Have you ever had the caravan or trailer you were towing start to sway? It can be a scary phenomenon, especially because it usually happens unexpectedly and for no apparent reason.
Truth is, any caravanner can encounter sway, no matter how experienced you are, how well set-up your rig is or how carefully you follow conventional wisdom to reduce it. There’s so much literature, advice, hints and tips floating around the caravanning community, telling us how to reduce the chance of it happening, and even plenty of online videos involving treadmills and model caravans, showing what happens if we load them incorrectly.
When you think of a car towing a caravan (which is just dead weight on ball bearings), it seems like it should just follow the car directly in front of it, wherever it goes. But why doesn’t it always work like that? To understand the phenomenon, we have to delve into the world of physics, thermodynamics and grey nomad obsession.

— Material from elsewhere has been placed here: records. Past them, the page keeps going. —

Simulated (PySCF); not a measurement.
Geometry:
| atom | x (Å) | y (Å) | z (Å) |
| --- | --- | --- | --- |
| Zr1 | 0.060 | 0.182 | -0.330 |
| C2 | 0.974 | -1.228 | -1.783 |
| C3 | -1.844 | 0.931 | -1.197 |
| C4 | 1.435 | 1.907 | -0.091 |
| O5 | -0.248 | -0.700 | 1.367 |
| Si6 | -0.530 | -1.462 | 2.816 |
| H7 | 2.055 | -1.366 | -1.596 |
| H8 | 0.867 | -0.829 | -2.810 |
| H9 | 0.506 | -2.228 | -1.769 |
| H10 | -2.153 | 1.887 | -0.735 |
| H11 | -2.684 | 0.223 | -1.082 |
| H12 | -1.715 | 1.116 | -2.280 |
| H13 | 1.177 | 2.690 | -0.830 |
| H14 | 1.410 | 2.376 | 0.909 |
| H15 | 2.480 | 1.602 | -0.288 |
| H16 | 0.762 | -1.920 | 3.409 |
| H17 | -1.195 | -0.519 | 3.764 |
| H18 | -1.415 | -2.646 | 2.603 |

Firstly, let’s look at what exactly a caravan is doing when it’s swaying or snaking behind the tow vehicle. If we view it from above, the snaking motion shows us one important thing: the caravan’s wheels are actually travelling further than the car’s. Assuming the car is moving in a mostly straight line, the caravan behind it is winding down the road and the line each caravan wheel takes is longer than those of the car’s it’s following. Therefore, during a sway, the caravan is travelling faster than the car. You could even say that a swaying caravan is trying to overtake you!
How is this possible?
Understandably, we think of a caravan as a powerless vehicle, which it is. But power isn’t what makes things move – it’s just a measure of how fast we can create energy or move things. Energy is what makes things move and a caravan, in the right situation, has plenty of that.
If we want to keep it simple (which we do), let’s look at potential energy. Potential energy is the energy an object possesses due to its position relative to another object. In the physics world, it’s measured as mass x height x gravity. If we look at two balls, sitting 1cm above ground, they have a small amount of potential energy, because if they fall, they can’t fall far. Held above your head, their energy is far higher, because they have a long way to fall. Then if we compare the two balls, the one that weighs more has more energy again. A 3000kg caravan at the top of the hill, then, has a lot of potential energy.
A caravan can also be given energy by the car towing it. Kinetic energy, as we know it, is the energy possessed by something due to the relationship between its mass and velocity. However, those energies acting on a caravan will only make it go in a straight line, and at the same speed as the car or 4WD towing it.
But what if the caravan is given more energy from another source? Or energy is taken from the car faster than it’s taken from the caravan. Really, that’s the only way a caravan can end up travelling faster than the car towing it. A big gust of wind on the side or back the caravan, such as from the draft of a passing truck, will act as if on a boat sail and add energy. Even the deceleration of the car will change the energy of the caravan relative to it, so the two push together like an accordion (which, incidentally, is also the motion that trips mechanical override brakes). It could also just be the result of human error, like not having the electric brake controller set up correctly.
All of this is totally fine if both the car and caravan stay on the same course – the caravan’s extra energy will push the car straight forward, and the car will use gearing or brakes to slow the whole combination down. But what if the caravan doesn’t push the car straight forward?
When it pushes to the left or right
In most cases, nothing much will happen – the mass of the car, its grip on the road and its suspension will all combine to absorb the energy, turn it into heat, and you’ll pull up to camp that night, none the wiser. But, sometimes, the push will be enough to unbalance the connection between car and caravan, just a little. So how does it escalate?
You have to remember that anything in motion wants to keep moving in a straight line and will resist any change to that direction of movement. We know it as inertia. A caravan that’s swaying has been forced to move both sideways and forwards at the same time and, as long as that caravan (usually by virtue of its mass, position or sail area) has more energy compared to the car, it will continue to do that. What makes it worse, is the further the caravan moves sideways, the less there is in front of it to slow it down. Then it whips back to the other side, taking all that energy with it, making the situation worse.
How do you stop it?
What you can’t do is give the car more energy through acceleration. That will take too long and your car or 4WD simply isn’t powerful enough. Most likely, you will just crash faster. Instead, you must take the energy out of the caravan and the most effective way to do that is to apply the caravan’s brakes. This is exactly the principle behind caravan stability systems.
Very simply, these systems activate the brakes of the caravan without the driver needing to do anything, and faster than they could if they were going to. It will keep the brakes on until it recognises the caravan is no longer swaying. As complicated as the circumstances actually are to get a caravan to sway, it’s remarkably simple to stop it.
The next time your caravan starts to sway, remember that it has started to travel faster than your car. The best way to counteract it is using the override on your electric brake controller, or having a stability control system fitted. This will easily slow your caravan down before everything gets out of control.